Technical Overview

Architecture

Kony Fabric Sync

The server has following tasks:

It is responsible for the queuing the client requests and applying the client changes to backend datasource.
As part of data synchronization, it identifies data packages to be downloaded for individual mobile devices (data allocation), determines the delta data to be sent to the device (delta data determination), manages conflict situations and provides configuration and monitoring tools.
It is responsible for loading the appropriate datasource provider and communicating with the backend.
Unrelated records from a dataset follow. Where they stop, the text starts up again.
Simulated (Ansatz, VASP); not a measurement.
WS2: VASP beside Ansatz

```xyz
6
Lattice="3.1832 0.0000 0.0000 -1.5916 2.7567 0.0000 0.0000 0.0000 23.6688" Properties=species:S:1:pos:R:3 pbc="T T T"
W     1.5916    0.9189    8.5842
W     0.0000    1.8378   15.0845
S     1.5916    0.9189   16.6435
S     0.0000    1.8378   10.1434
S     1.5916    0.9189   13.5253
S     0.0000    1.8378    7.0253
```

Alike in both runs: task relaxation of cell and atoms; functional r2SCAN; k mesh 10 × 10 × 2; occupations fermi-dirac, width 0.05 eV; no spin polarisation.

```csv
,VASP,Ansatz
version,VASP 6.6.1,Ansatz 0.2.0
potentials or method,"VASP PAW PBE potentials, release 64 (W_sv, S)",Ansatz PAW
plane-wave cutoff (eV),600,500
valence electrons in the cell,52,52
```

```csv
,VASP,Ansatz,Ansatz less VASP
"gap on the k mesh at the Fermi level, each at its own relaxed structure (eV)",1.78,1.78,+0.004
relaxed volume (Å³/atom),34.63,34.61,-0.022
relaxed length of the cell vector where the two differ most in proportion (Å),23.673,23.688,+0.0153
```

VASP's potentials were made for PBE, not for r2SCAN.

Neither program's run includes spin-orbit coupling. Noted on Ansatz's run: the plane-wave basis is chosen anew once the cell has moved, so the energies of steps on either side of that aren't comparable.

Kony Fabric Sync Client Library

The client side library has the following tasks:

Data persistence to the SQLite device database.
Change tracking / delta determination on the client side.
Performing data synchronization with the Kony Fabric Sync.
Logging and tracing.

Sync Strategies

During offline operation, the mobile application on the device is completely disconnected from the sync. Instances of the same application that may run on other mobile devices at the same time, either connected to or disconnected from the sync. Data stored locally on the mobile device running in offline mode may be modified or deleted or new data may be created. Potentially, the same data entity may be modified by multiple mobile clients concurrently, running either in online or offline operation, with potential effects on the server data store. These modifications that may be in conflict with others, have to be synchronized with the data on the server when a mobile application switches back to online operation. During this process, conflicts need to be reconciled and updates have to be made available to other application clients connected.

To enable the above synchronization needs the server may choose to store the data before merging it with the Enterprise Datasource. Though this is not a mandatory requirement, it is very desirable when the Enterprise Datasource has not been designed for handling additional mobile users or is only occasionally available.

Kony Fabric Sync provides two flexible sync strategies that help the application developer design the application that best suites the enterprise needs.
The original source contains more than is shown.